On November 27, 2019, the government announced huge changes that affect thousands of international real estate investors living in Japan. The changes regard a tax loophole that has previously allowed many individuals to reduce their income taxes payable in Japan. This would further reduce other taxes payable such as Resident Tax, National Health Insurance tax, etc. The closing of the loophole has numerous implications. Those currently using the loophole will not be able to use it anymore. Additionally, where will they will invest their real estate investment budget moving forward? What will the impact be on real estate prices both inside and outside of Japan? How will this affect the fate of entire corporations?
Which tax loophole will the government close?
The tax loophole pertains to overseas real estate investment by those who pay taxes in Japan. In Japan, real estate investors can take advantage of generous depreciation deductions to lower their taxes. The closure of the tax loophole will only affect overseas, not Japanese, real estate investments.
Why does the government of Japan allow deductions for building depreciation deductions?

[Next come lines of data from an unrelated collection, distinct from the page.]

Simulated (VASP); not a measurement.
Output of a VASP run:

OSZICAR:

The rationale is that a building degrades over time and loses value. This is a notional loss for tax purposes. Usually, the government allows a taxpayer to deduct losses from his/her taxable income. Eventually, the owner will have to perform maintenance. Make repairs. Even tear down the building and build a new one. Therefore, he or she gets a tax break.
In Japan, this deduction makes sense. In Japan, buildings typically do not have a very long lifespan. According to the government, a wooden building depreciates fully after 22 years (38 for brick, 47 for concrete). In reality, though, these are underestimates. The buildings usually last longer than that. However, overall, these depreciation numbers make sense—for Japan. After all, Japan has earthquakes, typhoons, etc. that reduce the lifespan of a building. It is also generally better to build a less expensive structure with a shorter lifespan in Japan.
For example, imagine that you buy a new wooden house. The building has a value of ¥22,000,000 (the deduction does not apply to land). The house will depreciate by ¥1,000,000 each year, for 22 years. Each year, you can deduct ¥1,000,000 from your income tax. Why? Because real estate revenue/expenses and wages from your day job are both in the same “income” taxation category.
Once a building is fully depreciated, it is possible to use depreciation again on an accelerated schedule. If you buy a fully depreciated building, you can depreciate the full value in a much shorter time. For a wooden building, this is four years (brick buildings: seven, concrete buildings: nine).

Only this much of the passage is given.